Sasol released a trading statement on Tuesday (8 February) for the six months ended 31 December 2021 (1H22). Headline EPS are now expected to be 16%-20% lower for the period, despite the higher oil and chemical prices lifting its profit margins. The reason for this, according to the company, is its hedges and coal challenges locally.
Figure 1: Sasol 1H22 trading statement overview, Rbn except per share
Source: Anchor, company data
How does the trading statement compare to consensus analyst expectations?
For the full year (FY22), Bloomberg consensus analyst forecasts are expecting core HEPS of R45.05 and EBITDA of R60.7bn. The trading statement suggests that Sasol should at least be able to meet these FY22 consensus expectations. Oil and chemical prices appear likely to be stronger in 2H22 compared to 1H22, so the second half could also be stronger for the company. We note that, while Sasol has had operational issues over the period, the macro environment has been a strong enough tailwind for the company.
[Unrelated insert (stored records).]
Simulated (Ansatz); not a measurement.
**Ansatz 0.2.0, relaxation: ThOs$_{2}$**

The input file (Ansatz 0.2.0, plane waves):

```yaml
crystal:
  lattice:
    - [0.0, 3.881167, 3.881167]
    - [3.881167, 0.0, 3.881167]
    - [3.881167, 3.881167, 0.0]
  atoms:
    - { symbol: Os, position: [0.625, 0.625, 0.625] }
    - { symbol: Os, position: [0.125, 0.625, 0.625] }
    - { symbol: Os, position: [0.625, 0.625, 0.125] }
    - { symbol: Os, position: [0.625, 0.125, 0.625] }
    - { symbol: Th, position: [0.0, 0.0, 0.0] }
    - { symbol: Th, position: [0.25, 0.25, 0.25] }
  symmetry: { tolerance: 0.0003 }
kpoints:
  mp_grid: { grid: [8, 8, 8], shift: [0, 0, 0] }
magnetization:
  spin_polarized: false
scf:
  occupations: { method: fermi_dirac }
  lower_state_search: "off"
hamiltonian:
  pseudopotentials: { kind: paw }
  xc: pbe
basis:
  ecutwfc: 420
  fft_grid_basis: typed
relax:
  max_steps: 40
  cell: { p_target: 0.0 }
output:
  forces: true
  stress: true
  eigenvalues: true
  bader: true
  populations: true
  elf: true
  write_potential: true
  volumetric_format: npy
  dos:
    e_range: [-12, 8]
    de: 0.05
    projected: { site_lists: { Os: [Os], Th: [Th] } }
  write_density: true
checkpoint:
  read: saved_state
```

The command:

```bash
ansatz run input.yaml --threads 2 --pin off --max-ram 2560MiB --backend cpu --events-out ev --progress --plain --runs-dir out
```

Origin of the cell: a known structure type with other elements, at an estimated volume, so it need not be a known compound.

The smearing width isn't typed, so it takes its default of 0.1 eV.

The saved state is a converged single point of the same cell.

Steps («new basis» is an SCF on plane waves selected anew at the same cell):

Why the Sasol story is very different vs a couple of years ago
The Lake Charles Chemicals Project’s (LCCP’s) capex is done, and Sasol’s Group capex should now sustainably be less than half of what it was while that project was being completed. Sasol has also guided to FY22 capex of R20bn-R25bn (see Figure 2 below for Sasol’s capex history).
Figure 2: Sasol capex, FY11-FY21 (Rbn)
Source: Anchor Bloomberg
The lower capex requirement should result in much better free cash flow (FCF) generation. In FY21, Sasol was FCF positive for the first time since FY15 (see Figure 3).
Figure 3: Sasol FCFE/share, FY11-FY21
Source: Anchor Bloomberg
We would expect FCF to remain strong, especially given where oil and chemical prices are trading at currently. Finally, following its asset disposal programme, Sasol’s net debt halved in FY21 from R157bn to R74bn. The balance sheet is now in a much better position.
Sasol is a cyclical with a recent history of challenging operational performance and capital allocation. There are also question marks over the long-term around how Sasol will operate in a world aiming to reduce carbon emissions (and what that means for capex, etc.). Nevertheless, Sasol is in a dramatically better fundamental position to where it was a couple of years ago. Net debt has halved, while capex has more than halved. FCF should be stronger, and the business has the tailwind of strong oil and chemical prices at present. FY23 HEPS at spot is estimated to be c. R70/share, putting the share at below 5x those earnings. Given this backdrop, we continue to view Sasol as a strong buy.